The holiday ticket was cut 133 miles each and Locomotive Engineer Macleod was paid 249 miles for each of his holiday tickets, December 25 and 26.

The Brotherhood contends that Locomotive Engineer Macleod is entitled to an amount equal to his earnings, exclusive of overtime, for the last tour of duty worked by him prior to the general holiday as outlined in article 79.8(b) of agreement 1.2

FOR THE BROTHERHOOD: FOR THE COMPANY:

(SGD.) W. A. Wright (SGD.) M. Healey

General Chairman for: Assistant Vice-President, Labour Relations

There appeared on behalf of the Company:

J. B. Dixon – System Labour Relations Officer, Montreal

J. T. Torchia – Manager, Labour Relations, Montreal

V. J. Vena – Coordinator, Transportation, Montreal

And on behalf of the Brotherhood:

W. A. Wright – General Chairman, Saskatoon

M. Simpson – Vice-General Chairman, Saskatoon

 

AWARD OF THE ARBITRATOR

The instant grievance turns on the interpretation and application of article 79.8(b) of the collective agreement, which provides as follows:

79.8(b) Holiday pay for an employee qualified under paragraphs 79.3 and 79.6 shall be an amount equal to an employee’s earnings, exclusive of overtime, for the last shift or tour of duty worked by him prior to a general holiday provided that such amount shall not be less that the equivalent of a minimum day in the class of service performed on that shift or tour of duty.
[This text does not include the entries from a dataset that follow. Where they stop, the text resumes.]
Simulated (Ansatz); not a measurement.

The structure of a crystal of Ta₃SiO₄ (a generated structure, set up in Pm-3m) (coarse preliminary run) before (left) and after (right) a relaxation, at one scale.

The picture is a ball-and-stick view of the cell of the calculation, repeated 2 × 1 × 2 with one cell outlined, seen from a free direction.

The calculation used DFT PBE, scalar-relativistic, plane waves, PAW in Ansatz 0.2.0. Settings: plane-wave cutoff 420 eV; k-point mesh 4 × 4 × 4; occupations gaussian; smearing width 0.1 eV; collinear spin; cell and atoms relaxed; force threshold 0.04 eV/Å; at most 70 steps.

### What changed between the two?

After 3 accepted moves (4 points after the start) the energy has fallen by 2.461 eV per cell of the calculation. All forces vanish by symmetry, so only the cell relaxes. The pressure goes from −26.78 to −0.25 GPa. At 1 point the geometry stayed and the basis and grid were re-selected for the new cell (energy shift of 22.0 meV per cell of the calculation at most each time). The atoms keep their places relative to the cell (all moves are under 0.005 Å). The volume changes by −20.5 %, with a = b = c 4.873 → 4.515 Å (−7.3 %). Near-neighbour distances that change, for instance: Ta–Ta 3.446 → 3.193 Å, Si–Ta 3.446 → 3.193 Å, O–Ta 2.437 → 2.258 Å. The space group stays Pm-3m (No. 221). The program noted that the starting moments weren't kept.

The facts are not in dispute. December 25 and 26 are general holidays for the purposes of article 79.8(b). On December 23, 1990 Locomotive Engineer Macleod was ordered for 17:00 for Train 770 scheduled to travel from Robert’s Bank to Boston Bar. The crew was delayed at Robert’s Bank for seven hours and twenty-five minutes, as their train had not completed dumping operations at that location. The grievor filed a notice requesting rest, as he was entitled to do. His train departed Robert’s Bank at 01:05 hours, on 24 December 1990, and the crew was relieved at Pratt, some twenty-one miles from Robert’s Bank, whereupon they were taxied from Pratt back to Thornton Yard, going off duty at 02:05 hours. It is not disputed that the distance travelled by the grievor both in deadheading from Thornton Yard to Robert’s Bank, operating Train 770 from Robert’s Bank to Pratt and deadheading from Pratt to Thornton Yard totals 159 miles. It is also agreed that under the terms of article 28.8(a)(ii) Note 2 the grievor was properly paid for 362 miles. Of those, 159 miles were travelled while 203 miles were miles which the grievor would have otherwise earned, and which were credited to him in accordance with article 28.8(a)(ii) Note 2.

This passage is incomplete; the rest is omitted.